A while ago I wrote an article on high storage latency. This article discussed the relationship between the amount of latency and IO blocksize used by the OS running in your virtual machine.
In this new article I want to discuss a latency message I recently faced in several vSphere 5 environments. The alert is like:
“Device x performance has deteriorated. I/O latency increased from average value of y microseconds to z microseconds.”
The alert shows up in both the vSphere client as well as in the vmkernel.log. X shows the naa ID of the storage device, y & z latency values in microseconds. The alert indicates that latency increased from the normal value ‘y’ (let’s say 10000 microseconds = 10 miliseconds) to values as high as 500000 microseconds (=500 ms), and sometimes even higher.
Of course latency values of 500 ms are not desired, so there might be problem with the storage device. A good way to determine what’s happening on your storage is to run an analysis using esxtop batch mode. After collecting performance data you can analyse the data using Windows perfmon. More information on that is available in this article.
Now look for the time of the alert and compare this with the actual values that the esxtop results show. Important: vmkernel.log and esxtop results always show UTC time, while the vSphere Client uses local time for messages and alerts.
My experience is that the displayed values in the “performance has deteriorated” alert (converted to milliseconds) are most of the time not the same with the values observed by esxtop. Actually, esxtop values are most of the time (2x-6x) lower than values reported in the alert. Important: don’t only investigate the latency value; it’s also important to investigate the behavior of the graph/latency. For example: a latency spike is something different than an increase in latency which slowly decreases. A latency spike is most of the time something not to worry about, it indicates an increase in latency for a very short period of time. An increase in storage latency which continues for a while could indicate a performance problem.
I’ve seen various “Device x performance has deteriorated. I/O latency increased from average value of y microseconds to z microseconds” alerts, which could most of the time be linked to latency spikes. Always be careful but in these cases there was not too much to worry about.
Moreover, when using perfmon for analyzing esxtop results you might also notice latency values fluctuating a little depending on the timeframe you’re analyzing. This has to do with the way perfmon works; perfmon will show you an average value in the graph…this value is dependending on the esxtop value and the timeframe you’re observing. If you have the maximum zoom level, esxtop will show you the actual esxtop values (which are still lower then in the “performance has deteriorated” alert).

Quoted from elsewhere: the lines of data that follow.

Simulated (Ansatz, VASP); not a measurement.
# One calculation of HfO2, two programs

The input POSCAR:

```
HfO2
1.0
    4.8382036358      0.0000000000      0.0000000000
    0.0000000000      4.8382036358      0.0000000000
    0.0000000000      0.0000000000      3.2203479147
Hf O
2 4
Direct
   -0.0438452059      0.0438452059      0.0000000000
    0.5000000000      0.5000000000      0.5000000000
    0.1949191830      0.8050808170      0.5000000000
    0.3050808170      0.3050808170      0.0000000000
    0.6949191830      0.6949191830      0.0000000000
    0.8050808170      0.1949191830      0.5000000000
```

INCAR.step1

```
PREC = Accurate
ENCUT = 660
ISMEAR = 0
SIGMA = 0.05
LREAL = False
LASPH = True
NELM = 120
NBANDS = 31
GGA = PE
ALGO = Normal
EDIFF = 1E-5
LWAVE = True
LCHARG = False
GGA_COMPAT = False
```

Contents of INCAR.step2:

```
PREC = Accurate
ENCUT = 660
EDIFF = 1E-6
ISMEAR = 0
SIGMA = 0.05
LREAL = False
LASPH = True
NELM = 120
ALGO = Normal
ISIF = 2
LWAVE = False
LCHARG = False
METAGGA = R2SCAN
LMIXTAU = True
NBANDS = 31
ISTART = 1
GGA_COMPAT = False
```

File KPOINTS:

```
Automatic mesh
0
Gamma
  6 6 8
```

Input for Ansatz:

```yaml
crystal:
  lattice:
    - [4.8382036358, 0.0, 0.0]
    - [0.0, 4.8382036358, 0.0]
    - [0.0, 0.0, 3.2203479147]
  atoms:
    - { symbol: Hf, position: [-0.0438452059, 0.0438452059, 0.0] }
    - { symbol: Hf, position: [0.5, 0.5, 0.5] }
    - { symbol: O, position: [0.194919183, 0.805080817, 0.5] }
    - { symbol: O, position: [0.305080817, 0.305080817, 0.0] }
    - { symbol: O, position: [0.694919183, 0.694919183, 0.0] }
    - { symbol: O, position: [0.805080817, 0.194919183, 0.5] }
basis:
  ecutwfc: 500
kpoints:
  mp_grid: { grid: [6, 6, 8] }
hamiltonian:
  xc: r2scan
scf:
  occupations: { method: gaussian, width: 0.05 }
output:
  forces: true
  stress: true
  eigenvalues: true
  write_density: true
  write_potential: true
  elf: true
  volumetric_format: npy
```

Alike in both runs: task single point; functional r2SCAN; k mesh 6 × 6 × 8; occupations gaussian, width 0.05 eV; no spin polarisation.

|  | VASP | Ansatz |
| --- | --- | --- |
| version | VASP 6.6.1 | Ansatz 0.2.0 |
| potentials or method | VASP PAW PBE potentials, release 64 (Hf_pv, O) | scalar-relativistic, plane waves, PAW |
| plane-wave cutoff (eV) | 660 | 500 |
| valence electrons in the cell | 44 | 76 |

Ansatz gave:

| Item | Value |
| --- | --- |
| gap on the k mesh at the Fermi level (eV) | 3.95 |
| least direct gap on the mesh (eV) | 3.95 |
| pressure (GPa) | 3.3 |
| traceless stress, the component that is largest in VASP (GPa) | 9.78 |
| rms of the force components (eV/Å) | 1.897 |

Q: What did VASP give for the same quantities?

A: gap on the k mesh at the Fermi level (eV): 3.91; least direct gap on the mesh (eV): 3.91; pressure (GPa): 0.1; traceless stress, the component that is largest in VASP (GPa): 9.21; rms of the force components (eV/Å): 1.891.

I hope this post helps you thinking about storage latency. Good luck on resolving the issues you might face! Also check this VMware KB article.
Important remark: Although the alert discussed in this article can be a “false positive”, there are also numerous posts about a networking bug in vSphere 5 which can affect software iSCSI. More information is available on vmtoday.com.
One Comment
Manish
Please include the link to KB 1008205 to use esxtop for finding storage performance issues as well.